- Denzel Washington, Rami Malek, Jered Leto
- Written by
- John Lee Hancock
- Directed by
- John Lee Hancock
- Run Time
- 2h 7min
- Relese Date
- January 29th, 2021
With true crime seeing like it is all the rave these days, with endless podcast and streaming documentaries, you would assume Hollywood wouldn’t be too far behind to jump on the train. This territory though isn’t new for movies, as there has been films about crime long before being a digital detective was a thing. I for one love a good detective story and have always loved a noirs, even to the point I accepted some of the neo-noirs of the late nineties. Flash forward to 2021 and writer/director John Lee Hancock is taking inspiration from those from the late nineties for his latest The Little Things.
In the real world L.A. County has been the home to some of the most notorious serial killers, with the likes of The Night Stalker and Hillside Strangler, so it is fitting to use that city as a back ground for a fictional manhunt. Deke Deacon (Denzel Washington) used to be a detective for L.A. County until a case he was working on broke him, causing him to take up being a patrol officer in a quite county, where the most exciting thing that happens is a sign getting broken. Deke though is about to go back to the big city to retrieve some evidence for a case and when he gets there he finds himself intrigued with an investigation that is gripping the city. The detective working the case, Jim Baker (Rami Malek) is a young hot shot, but after running into Deke and getting some info on him, invites Deke to tag along to the latest crime scene. Once there the blood starts pumping and Deke starts to do his own thing and tries to help Baker solve the case. Their work together leads them to a suspect named Albert (Jered Leto) who seems to check all the boxes, but still has a few secrets that need discovering. The clock is ticking though and these two detectives need to find a murderer before time runs out.

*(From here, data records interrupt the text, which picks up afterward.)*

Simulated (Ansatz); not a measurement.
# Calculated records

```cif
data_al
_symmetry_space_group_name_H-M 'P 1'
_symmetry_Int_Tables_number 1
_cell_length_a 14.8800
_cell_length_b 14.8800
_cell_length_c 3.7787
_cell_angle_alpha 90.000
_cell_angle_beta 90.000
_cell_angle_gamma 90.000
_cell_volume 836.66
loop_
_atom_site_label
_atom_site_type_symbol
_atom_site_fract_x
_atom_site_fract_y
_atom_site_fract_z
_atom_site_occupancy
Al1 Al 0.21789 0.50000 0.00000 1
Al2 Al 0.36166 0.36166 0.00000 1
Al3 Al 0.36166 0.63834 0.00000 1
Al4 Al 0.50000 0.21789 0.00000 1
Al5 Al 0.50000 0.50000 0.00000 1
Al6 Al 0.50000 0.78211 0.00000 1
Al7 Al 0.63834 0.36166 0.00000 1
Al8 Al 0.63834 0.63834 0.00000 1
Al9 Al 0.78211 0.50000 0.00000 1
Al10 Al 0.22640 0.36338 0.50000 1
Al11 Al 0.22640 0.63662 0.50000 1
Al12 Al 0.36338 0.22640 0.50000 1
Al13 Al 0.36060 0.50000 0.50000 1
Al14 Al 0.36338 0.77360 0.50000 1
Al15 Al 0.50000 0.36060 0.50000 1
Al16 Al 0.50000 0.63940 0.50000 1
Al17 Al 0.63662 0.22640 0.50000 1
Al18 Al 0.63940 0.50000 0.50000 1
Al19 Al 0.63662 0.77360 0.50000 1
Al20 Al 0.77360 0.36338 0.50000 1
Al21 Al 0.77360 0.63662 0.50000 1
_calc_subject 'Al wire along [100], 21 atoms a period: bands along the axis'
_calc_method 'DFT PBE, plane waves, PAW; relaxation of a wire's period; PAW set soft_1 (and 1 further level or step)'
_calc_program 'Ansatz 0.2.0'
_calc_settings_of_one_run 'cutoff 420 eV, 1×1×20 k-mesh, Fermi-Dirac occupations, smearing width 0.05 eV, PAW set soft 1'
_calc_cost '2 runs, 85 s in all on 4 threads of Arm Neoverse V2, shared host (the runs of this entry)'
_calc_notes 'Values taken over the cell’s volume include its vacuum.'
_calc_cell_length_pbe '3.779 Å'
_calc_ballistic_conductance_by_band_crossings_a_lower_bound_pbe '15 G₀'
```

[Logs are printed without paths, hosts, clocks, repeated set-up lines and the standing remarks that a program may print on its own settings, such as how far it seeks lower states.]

The Little Things starts off with some promise with a scene that no one would want to experience on a lonely, dark highway. Follow that up with the entrance of the always great Denzel and you have gotten off on the right foot. The story by Hancock sticks to the standard detective path, but does take a detour at about the half way point, or when Leto enters the picture. That is also the same time my interest in the film started to wain, as Leto’s character or at least how he chose to play him just didn’t feel like it was the right choice. In fact of the three leads, the only one who feels right is Washington, who is good in just about any role. The mis-casting is not the only flaw, as the score also feels out of place, which starts adding up pieces to my disappointment that this wasn’t as good as it was intending to be. Comparing this to those neo-noir films of the nineties feels pretty fitting, as most of those offering were not very good or memorable either. They always say the little things mean the most, well in this case, it was most of the big things that I was just plain disappointed in.